‘When I go into work and someone’s like: ‘You’re wearing girls’ nails!’ I’m like: ‘My nails are pink because I painted them pink, and fuck you.’
On the day of Chris’ interview, they brought with them an incredible outfit that they created themselves from scratch using recycled materials. The main event is a 1920s-style dress made from old fishing net and is accompanied by some white jelly sandals and a pair of earrings made from shells and bottle tops. This ensemble was the first that Chris ever crafted in this way and was made especially for Sink the Pink’s quarterly queer ball. What Chris loves about the Sink the Pink ball, a clubbing experience with drag performance, is the atmosphere; everyone there is happy and dressed up to the nines, looking amazing. ‘It’s empowering to know that you can wear what you want and nobody is remotely gropey.’ For Chris, who is non-binary and identifies as queer, this is an important ensemble because they wore it to a place where they felt they could wear whatever they pleased. ‘I guess I’d see this as an outfit only for a queer space.’

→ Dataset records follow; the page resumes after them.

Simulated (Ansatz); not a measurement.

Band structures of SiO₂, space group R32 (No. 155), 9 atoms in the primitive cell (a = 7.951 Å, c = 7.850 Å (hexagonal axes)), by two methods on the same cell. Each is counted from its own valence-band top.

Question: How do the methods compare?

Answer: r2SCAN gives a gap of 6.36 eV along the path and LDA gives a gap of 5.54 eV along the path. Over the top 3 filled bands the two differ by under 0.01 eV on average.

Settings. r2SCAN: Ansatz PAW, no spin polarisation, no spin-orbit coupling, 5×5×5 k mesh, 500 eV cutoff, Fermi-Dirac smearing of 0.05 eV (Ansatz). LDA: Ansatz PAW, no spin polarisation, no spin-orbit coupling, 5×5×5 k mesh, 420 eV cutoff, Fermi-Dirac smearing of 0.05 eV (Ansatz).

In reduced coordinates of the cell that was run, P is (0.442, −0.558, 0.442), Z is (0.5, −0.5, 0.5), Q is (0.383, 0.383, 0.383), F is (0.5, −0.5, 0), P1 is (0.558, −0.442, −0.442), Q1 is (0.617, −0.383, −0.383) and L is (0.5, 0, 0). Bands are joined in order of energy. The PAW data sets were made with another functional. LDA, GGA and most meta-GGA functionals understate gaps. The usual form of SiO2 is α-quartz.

Unfortunately, Chris’ experience of making their way from the event to the tube station in the early hours of the morning was a far cry from their positive start to the night. ‘It was a horrible wake-up call. We got some verbal abuse. The first part of the night was amazing wearing [this outfit], and then there was this shock back into having to feel careful about what you’re wearing.’
Now, Chris makes a new outfit for a queer event every couple of months and enjoys how it enables them to dress in a totally unique manner. ‘This is dressing purely as self-expression, with no need for any practical quality of the garment. Obviously you’re warm, and you don’t need to cover up. It’s not a uniform for work and there’s no restriction on what gender it identifies as.’ This sense of creative freedom that Chris feels is largely thanks to Brighton, they tell us. ‘Being here gave me a lot more confidence to dress how I wanted to… Brighton helped me.’
Today, Chris describes their style as ‘offensively pastel’. In their view, the most confrontational way for a male-assigned person to dress is in a hyper feminine manner. Paradoxically, the softer and pinker the outfit, the more people seem to find offence in it. In a nutshell, their general way of dressing is ‘glamorous and ridiculous at the same time.’ ‘Maybe I’m a bit of an attention-seeker,’ Chris laughs. But, they add, in the words of Quentin Crisp, ‘It’s not enough to be queer; you’ve got to be seen to be queer’.